The rise of the composable commerce approach has changed the digital commerce tool landscape. New-generation digital commerce platforms such as Commercetools and Spryker can help adopt the composable approach to digital sales. At the same time, as the landscape evolves, traditional platforms built on the monolithic approach have developed their offering to provide good alternatives to their cloud-native competitors. Continuing our story around composable commerce, in this blog post, we’ll introduce you to the platforms and tools worth keeping on your radar.
Commercetools is a modern MACH approach (Microservices, API First, Cloud-Native, Headless) SaaS platform and an active promoter of the composable commerce philosophy.
Its strengths are in flexibility and pre-built integrations (accelerators) that speed up the heavy effort of initial implementation. Ever since it acquired Frontastic in 2021, commercetools has also been able to offer a very solid frontend as a service (FeaaS).
Extensions for commercetools can be developed in several languages as there are different SDKs available to suit developers’ preferences.
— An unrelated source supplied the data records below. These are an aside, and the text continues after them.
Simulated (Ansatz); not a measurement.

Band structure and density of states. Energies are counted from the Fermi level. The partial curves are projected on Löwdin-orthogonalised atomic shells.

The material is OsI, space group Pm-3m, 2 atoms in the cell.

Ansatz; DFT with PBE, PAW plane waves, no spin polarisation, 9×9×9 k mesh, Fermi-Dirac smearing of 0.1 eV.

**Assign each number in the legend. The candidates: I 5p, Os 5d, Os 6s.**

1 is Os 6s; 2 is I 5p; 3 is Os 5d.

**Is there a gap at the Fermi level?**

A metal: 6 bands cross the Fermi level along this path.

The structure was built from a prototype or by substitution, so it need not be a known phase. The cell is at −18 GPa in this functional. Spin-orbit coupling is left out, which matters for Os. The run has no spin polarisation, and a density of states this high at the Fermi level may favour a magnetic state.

As commercetools truly represents the composable commerce philosophy, it has even stated that its target is to have customers be able to utilise only some parts of its offerings. This naturally means that some of the features like content management and search might be best to get from other providers. For example, several options in MACH Alliance and commercetools Marketplace can be used.
Being more geared towards serving B2C customers, commercetool’s B2B functionalities still lack maturity compared to some other alternatives. There are several B2B implementations with Commercetools, though, and they are bringing in new APIs for B2B features.
Spryker Cloud Commerce is a modular, cloud-native platform made for composable commerce. Spryker might be considered a newcomer in the field, but since its founding in 2014, it has grown rapidly.
Its strengths are its extensibility and mature B2B features, making it a good choice for complex B2B businesses.
In fact, Spryker’s first customer was a B2B Marketplace, and B2B functionalities have been one of its strong suits ever since. Spryker is equipped to handle, for instance, company accounts, approval limits, punchouts and RFQ processes — functionalities that often need to be separately implemented or purchased were you to use another product. Spryker also excels in its robust and customisable order management system.
Spryker is hosted in multi-tenant SaaS, but separate modules can be provided in a single-tenant PaaS environment for better customisation possibilities, meaning that you don’t need to find hosting for your customisations.
As Spryker is still quite young, the documentation or developer community is not yet as established as they are for Commercetools, let alone for Adobe Commerce, where many questions can be answered with a simple Google search. This also means that it does not have as many third-party connectors or modules available as some competitors, but it does have some pre-built connectors for, for example, PIM systems.
You might wonder how traditional ecommerce platforms like Adobe Commerce (Magento) and Shopify are positioned in the composable commerce field.
In general, both of these have been built on the monolithic approach and, for the most part, serve their purpose well. However, as the industry is moving towards composable, the traditional platforms are also beginning to restructure their architecture. Both Shopify and Adobe Commerce have, for example, been offering headless possibilities for some time.
To take things in a more composable direction, Adobe has already provided live search and product recommendations as SaaS services and has recently added a catalogue service to the list. According to Adobe, this approach provides significant performance improvements. We suspect that there will be more services like this coming up in the future, perhaps gradually replacing its monolithic core.
Shopify has recently launched its Commerce Components approach to promote composability. As it’s fresh from the oven, it remains to be seen how scaleable and decoupled their new take on the architecture is.
In general, we believe that there is no one-size-fits-all solution, and there are many paths towards composable architecture. Traditional solutions, as well as more modern ones, can also be used together with select third-party solutions for the most crucial areas of your digital commerce.
Most often, going composable using traditional ecommerce suites means that the platform itself is kept as close to vanilla as possible. This makes it easier to maintain and update. Combining the vanilla commerce engine with best-of-breed third-party or tailor-made solutions can offer you the benefits you’re looking for.
Digital experience composition tools
Taking a fully composable approach places a lot of requirements on architecture and its governance. With multiple different services, integrations and a lot of data, it’s crucial to consider data governance, GDPR, security and license cost management -while simultaneously avoiding breaks and spaghetti architecture.
To help manage all this, Digital Experience Composition (DXC) tools can act as a wrapper or a puzzle frame for all composable components. Tools such as Uniform, or MACH Composer have pre-built integrations to different kinds of SaaS services to speed up getting started.
Focus on your vision, not the tool
As we always say, there is no one-size-fits-all solution for commerce architecture. Each solution mentioned has its unique advantages, but as the field is rapidly developing, the solutions change, and new ones emerge quite quickly. Finding or building the right set of solutions for your company always begins with understanding your data structures, key processes and use cases, as well as your vision for the future. It’s our privilege at Columbia Road to support you in reaching your business objectives at all stages of the journey.